Logging Best Practices

Servers

Logging is not a new concept and in no way special to Python. Logfiles have existed for decades and there’s little reason to reinvent the wheel in our little world.

Therefore let’s rely on proven tools as much as possible and do only the absolutely necessary inside of Python[*].

A simple but powerful approach is to log to unbuffered standard out and let other tools take care of the rest. That can be your terminal window while developing, it can be systemd redirecting your log entries to syslogd, or your cluster manager. It doesn’t matter where or how your application is running, it just works.

This is why the popular twelve-factor app methodology suggests just that.

[*]This is obviously a privileged UNIX-centric view but even Windows has tools and means for log management although we won’t be able to discuss them here.

Centralized Logging

Nowadays you usually don’t want your logfiles in compressed archives distributed over dozens – if not thousands – of servers or cluster nodes. You want them in a single location; parsed, indexed, and easy to search.

ELK

The ELK stack (Elasticsearch, Logstash, Kibana) from Elastic is a great way to store, parse, and search your logs.

The way it works is that you have local log shippers like Filebeat that parse your log files and forward the log entries to your Logstash server. Logstash parses the log entries and stores them in in Elasticsearch. Finally, you can view and search them in Kibana.

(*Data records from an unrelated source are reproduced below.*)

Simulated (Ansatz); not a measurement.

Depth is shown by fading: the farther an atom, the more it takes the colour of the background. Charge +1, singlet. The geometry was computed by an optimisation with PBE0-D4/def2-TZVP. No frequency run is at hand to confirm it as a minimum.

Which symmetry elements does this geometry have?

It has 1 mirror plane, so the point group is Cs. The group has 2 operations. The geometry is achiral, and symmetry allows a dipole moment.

If your log entries consist of a JSON dictionary, this is fairly easy and efficient. All you have to do is to tell Logstash the name of your timestamp field.

Graylog

Graylog goes one step further. It not only supports everything those above do (and then some); you can also directly log JSON entries towards it – optionally even through an AMQP server (like RabbitMQ) for better reliability. Additionally, Graylog’s Extended Log Format (GELF) allows for structured data which makes it an obvious choice to use together with structlog.